Hi,
This is probably a retoric question, but… Is there a way to control where a cudaMalloc would allocate the data relative to offset zero in GPU RAM?
The problem is that I have very big data to allocate on the GPU, consider the following scenerio:
Allocate 1.5GB pointerA.
Allocate 700MB pointerB.
Allocate 700MB pointerC.
Allocate 700MB pointerD.
Allocate some various small size pointers.
For a C1060 that should fit, however depending on the positions of the arrays in the 4GB address space, it might fail.
Is there a way to ensure this would fit into memory other than making the arrays smaller by dividing them to chunks???

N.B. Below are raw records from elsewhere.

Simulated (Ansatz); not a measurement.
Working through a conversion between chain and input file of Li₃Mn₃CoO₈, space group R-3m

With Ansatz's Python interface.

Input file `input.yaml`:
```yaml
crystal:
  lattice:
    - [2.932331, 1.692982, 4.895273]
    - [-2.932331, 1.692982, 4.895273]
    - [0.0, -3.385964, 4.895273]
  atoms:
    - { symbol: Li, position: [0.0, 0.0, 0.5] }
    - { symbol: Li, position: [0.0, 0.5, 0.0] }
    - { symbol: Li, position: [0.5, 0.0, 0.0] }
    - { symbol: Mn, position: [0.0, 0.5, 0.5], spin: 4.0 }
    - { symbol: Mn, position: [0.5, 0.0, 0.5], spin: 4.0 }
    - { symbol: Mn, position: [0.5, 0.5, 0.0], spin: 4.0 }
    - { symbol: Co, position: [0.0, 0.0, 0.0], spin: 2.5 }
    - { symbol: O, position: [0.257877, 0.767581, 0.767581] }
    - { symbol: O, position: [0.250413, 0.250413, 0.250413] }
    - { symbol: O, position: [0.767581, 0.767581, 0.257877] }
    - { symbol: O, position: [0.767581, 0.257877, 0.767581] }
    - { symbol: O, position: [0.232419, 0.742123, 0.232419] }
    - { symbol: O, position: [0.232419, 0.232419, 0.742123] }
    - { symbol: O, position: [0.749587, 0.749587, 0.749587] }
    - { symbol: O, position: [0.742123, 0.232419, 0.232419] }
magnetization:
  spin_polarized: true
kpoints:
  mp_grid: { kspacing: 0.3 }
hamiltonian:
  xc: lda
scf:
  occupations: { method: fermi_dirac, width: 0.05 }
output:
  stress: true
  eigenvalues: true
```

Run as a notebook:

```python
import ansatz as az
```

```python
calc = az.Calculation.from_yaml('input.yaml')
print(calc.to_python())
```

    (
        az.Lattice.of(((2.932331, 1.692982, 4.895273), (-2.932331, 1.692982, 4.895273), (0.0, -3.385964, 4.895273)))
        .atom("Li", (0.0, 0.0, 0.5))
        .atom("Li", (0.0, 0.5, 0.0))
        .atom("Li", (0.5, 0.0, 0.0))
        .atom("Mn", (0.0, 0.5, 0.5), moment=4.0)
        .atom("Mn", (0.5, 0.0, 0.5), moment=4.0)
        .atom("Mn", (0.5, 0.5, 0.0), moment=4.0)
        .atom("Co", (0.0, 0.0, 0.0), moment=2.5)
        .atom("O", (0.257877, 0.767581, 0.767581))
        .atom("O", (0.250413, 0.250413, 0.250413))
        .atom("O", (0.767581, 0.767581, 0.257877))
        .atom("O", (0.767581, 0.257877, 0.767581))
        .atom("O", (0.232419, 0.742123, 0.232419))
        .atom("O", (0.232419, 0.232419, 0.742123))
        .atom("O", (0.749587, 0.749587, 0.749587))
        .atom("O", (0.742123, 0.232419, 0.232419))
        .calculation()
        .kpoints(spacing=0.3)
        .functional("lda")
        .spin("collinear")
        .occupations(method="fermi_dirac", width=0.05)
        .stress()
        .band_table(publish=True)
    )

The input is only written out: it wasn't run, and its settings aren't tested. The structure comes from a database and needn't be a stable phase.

I have come to the conclusion that the most reliable way to get this done is to allocate every last byte of free memory (or at least as much as your “big” storage needs require) on the device in an initialization stage at the beginning of the code, and then manage the division of chunks of memory out of that initial allocation yourself. The card/driver maintains a number of different page sizes which can result in all sorts of odd fragmentation and “lost” memory, to the point where single byte allocations in what appears to be “high” memory space, actually allocates complete 64kb pages.
I’ve seen loads of custom memory alloc functions for CPU, but none for GPU, till now. The main issue with coming up with such a function is that it has to provide allocation routines for different kinds of memories, 1D, 2D-pitch, 3D, memory arrays, texture, constant memory… !!!